Hard to have sympathy for ragged welsh
While it would be somewhat arrogant to suggest we ran riot, a 15-point margin is a pretty substantial winning difference when all is said and done.
I had expected it to be much closer but a man in the bin now equates to one, if not two, scores a game. It is difficult to have sympathy for Wales, given the stupidity of the misdemeanor involved. For whatever reason Lee Byrne, normally the epitome of composure, was all fired up. Even before the first of two mindless acts of indiscipline, he gave one of the touch judges a mouthful for failing to give him the yardage he felt he deserved from a penalty kick to touch.
The so-called professional foul on Tomas O'Leary got the sanction it deserved. His follow on in throwing the ball out of play could and should have got a second card of a different colour. Warren Gatland was absolutely right in his post-match comments when he highlighted his full-back's acts of indiscipline but equally, as with Alun-Wyn Jones against England, it does suggest an overhyped malaise within the squad.
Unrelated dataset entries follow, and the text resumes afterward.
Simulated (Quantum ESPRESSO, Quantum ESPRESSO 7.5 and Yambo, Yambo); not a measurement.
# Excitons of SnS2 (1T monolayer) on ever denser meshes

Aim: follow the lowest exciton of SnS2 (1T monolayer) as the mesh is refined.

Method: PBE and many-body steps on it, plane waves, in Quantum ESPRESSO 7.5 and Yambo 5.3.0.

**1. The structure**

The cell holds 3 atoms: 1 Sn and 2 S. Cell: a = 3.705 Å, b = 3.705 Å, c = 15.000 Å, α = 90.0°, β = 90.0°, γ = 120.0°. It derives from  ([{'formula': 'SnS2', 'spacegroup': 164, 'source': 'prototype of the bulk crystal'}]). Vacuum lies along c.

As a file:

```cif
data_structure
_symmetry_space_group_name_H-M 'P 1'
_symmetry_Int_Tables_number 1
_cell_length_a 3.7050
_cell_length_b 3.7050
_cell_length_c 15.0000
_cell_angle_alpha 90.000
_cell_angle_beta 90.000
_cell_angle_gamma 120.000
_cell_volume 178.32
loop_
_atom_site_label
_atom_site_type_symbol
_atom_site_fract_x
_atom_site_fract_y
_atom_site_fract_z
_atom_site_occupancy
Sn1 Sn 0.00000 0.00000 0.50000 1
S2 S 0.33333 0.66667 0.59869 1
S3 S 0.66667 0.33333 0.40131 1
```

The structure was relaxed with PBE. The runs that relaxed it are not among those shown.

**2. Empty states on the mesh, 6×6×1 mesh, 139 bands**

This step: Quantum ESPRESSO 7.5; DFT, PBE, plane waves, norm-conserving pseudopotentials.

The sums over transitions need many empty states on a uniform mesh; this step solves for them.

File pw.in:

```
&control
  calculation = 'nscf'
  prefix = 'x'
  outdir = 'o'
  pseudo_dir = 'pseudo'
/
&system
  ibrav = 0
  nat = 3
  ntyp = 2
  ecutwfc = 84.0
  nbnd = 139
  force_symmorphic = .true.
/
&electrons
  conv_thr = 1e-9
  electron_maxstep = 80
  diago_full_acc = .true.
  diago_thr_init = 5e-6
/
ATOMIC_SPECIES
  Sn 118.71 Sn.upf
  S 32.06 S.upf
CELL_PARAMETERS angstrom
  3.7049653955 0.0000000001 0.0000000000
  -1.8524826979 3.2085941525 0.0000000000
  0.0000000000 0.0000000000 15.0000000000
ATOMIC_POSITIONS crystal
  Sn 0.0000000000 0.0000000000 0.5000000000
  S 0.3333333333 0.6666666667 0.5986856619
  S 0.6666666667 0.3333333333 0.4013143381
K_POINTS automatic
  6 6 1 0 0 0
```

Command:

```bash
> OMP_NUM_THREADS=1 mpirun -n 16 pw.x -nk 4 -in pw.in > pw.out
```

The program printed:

It wasn't by any means the root cause to this third Welsh defeat in four but unless management keep a lid on pent-up dressing-room emotion, then self-destructive on-field eruption is inevitable. Perhaps a repeat lesson for Wales on 'fire in the belly, ice in the mind' prior to taking on Italy wouldn't go amiss.
While the Irish scrum did creak on occasion, it was one such set piece that effectively sealed the game as a contest. The Irish eight drilled the visitors when Martyn Williams had ignored a straightforward three points in favour of the five-metre scrum. Turning over that scrum will have provided the crowning moment for every Irish player involved.
Add to that an Irish line-out firing on all cylinders, the nub of the Welsh problem is a lot easier to understand. Without possession, even the most attack-conscious backs in the world will struggle, particularly against a well-organised opposition. It may not have been as obvious as the French in the first half in Cardiff but Ireland had the Welsh -- particularly down the outside tracks -- running the lines they wanted them to.
Only Jamie Roberts, through power and determination, managed to provide the occasional forward momentum. Otherwise it was the Welsh with too little space and too many players edging towards the touch line.
From an Irish perspective, there was much to enthuse without getting too carried away. We were street-wise and combative -- every player contributed, but with both locks and David Wallace the most conspicuous. Behind the scrum O'Leary was immense and a deserving Man of the Match. His box kicking is still in need of improvement, particularly on the right, where it is much too often overcooked for even the most willing kick-chaser in Tommy Bowe.
Keith Earls continues to grow into the top-quality international player we know he's capable of becoming. He was to the manor born alongside centurion Brian O'Driscoll in midfield.
Paddy Wallace will come back into the equation pending the extent of Gordon D'Arcy's injury. He deserves to be in that frame but, were the call mine, the centre combination to face Scotland in the event of D'Arcy missing out is a pure no brainer.
As for Jonny Sexton? Like at Twickenham, he missed some relatively easy point-scoring opportunities yet with ball in hand was again the business. That is the surest sign of a top-quality playmaking talent.
When the goalkicking goes awry, all the other bits and pieces stay in place. However, Declan Kidney has an important out-half call to make for Saturday, but we will develop that tomorrow.
For now, let us bask in a job well done and in a win that sets up the Croke Park finale for a Triple Crown decider. I, like Kidney, still believe in its significance.
The day we devalue a potential Triple Crown will be the day we commence on the slippery slope to nowhere.